Adolescent love among eccentrics
By Ann Hornaday
Friday, June 1, 2012
“Moonrise Kingdom” opens with no music -- just the sound of raindrops falling on the roof of a preternaturally cozy house, which the camera gently leads the audience through as the family members inside go about their rainy-day business.
Bathed in apple reds, egg-yolk yellows and an air of studied eccentricity, the house is immediately recognizable as yet another habitat created by Wes Anderson, a film director whose obsession with material culture, nostalgia and nursery comforts borders on the fetishistic.
Of course, for viewers who happen to share Anderson’s taste for boldly framed, bespoke productions -- in which everything looks (and most probably is) lovingly handmade and artisanal, “Moonrise Kingdom” will simply offer yet another chance to live, at least for a little while, in the kind of universe only Anderson can create. (You can almost smell the damp canvas and wood polish in that opening sequence.) Those who long ago wrote off the writer-director as insufferably mannered and arcane -- the usual term of art is “twee” -- well, they’re welcome to stay out in the rain.

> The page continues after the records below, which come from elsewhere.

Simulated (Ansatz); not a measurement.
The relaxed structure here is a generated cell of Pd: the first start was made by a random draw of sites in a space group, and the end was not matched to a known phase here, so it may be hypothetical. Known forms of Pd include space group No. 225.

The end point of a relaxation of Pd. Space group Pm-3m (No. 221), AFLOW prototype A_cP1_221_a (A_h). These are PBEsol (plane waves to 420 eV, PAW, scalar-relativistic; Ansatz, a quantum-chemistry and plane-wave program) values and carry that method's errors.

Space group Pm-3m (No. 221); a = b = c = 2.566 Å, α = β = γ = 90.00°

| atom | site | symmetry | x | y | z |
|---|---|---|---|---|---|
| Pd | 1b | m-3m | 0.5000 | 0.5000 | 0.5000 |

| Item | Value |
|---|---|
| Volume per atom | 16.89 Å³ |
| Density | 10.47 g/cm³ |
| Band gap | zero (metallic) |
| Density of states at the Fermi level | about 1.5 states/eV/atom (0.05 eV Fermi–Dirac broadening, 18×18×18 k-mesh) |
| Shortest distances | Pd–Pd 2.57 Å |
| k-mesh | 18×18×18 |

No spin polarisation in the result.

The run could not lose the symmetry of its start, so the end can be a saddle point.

That opening-scene house has a name, by the way: Summer’s End, which turns out to aptly capture a vaguely autumnal tale of young love that takes place in early September 1965 -- a time of Ford Falcons and mothers who smoked.
The 12-year-old girl who lives in the house, Suzy Bishop (Kara Hayward), wears miniskirts with her scuffed saddle shoes, and daring blue eyeshadow that wouldn’t be out of place on Carnaby Street. (Bearing a faint resemblance to Emma Watson, Hayward possesses a similarly compelling face for the screen, especially when she fixes the camera with a dark, adamantine stare.) In the past year, Suzy has struck up a pen-pal friendship with Sam Shakusky (Jared Gilman), a bespectacled, raccoon-tail-capped kid who as “Moonrise Kingdom” begins has just run away from Khaki Scout camp.
As explained by a nameless narrator played by Bob Balaban (looking every inch the Christmas elf in a Technicolor-red winter coat and jaunty green cap), “Moonrise Kingdom” will chronicle the adventures of Sam and Suzy, each of whom is woefully misunderstood by the adults in his or her life. In Suzy’s case, those grown-ups are a couple of preoccupied lawyers (Frances McDormand and Bill Murray), one of whom is a little more preoccupied than the other.
Which brings us to the supporting players in “Moonrise Kingdom”: Bruce Willis portrays the police chief (and apparently sole police officer) on the small New England island where the story takes place; if you think his mild-mannered Capt. Sharp represents a departure from his “Die Hard” days, just wait until the third act.
Edward Norton plays Khaki Scout master Ward, who swiftly organizes a squad of kerchiefed boys to use their “wilderness and orienteering skills” to track down their peer (he’s not exactly a friend, because he’s the most unpopular kid in the group).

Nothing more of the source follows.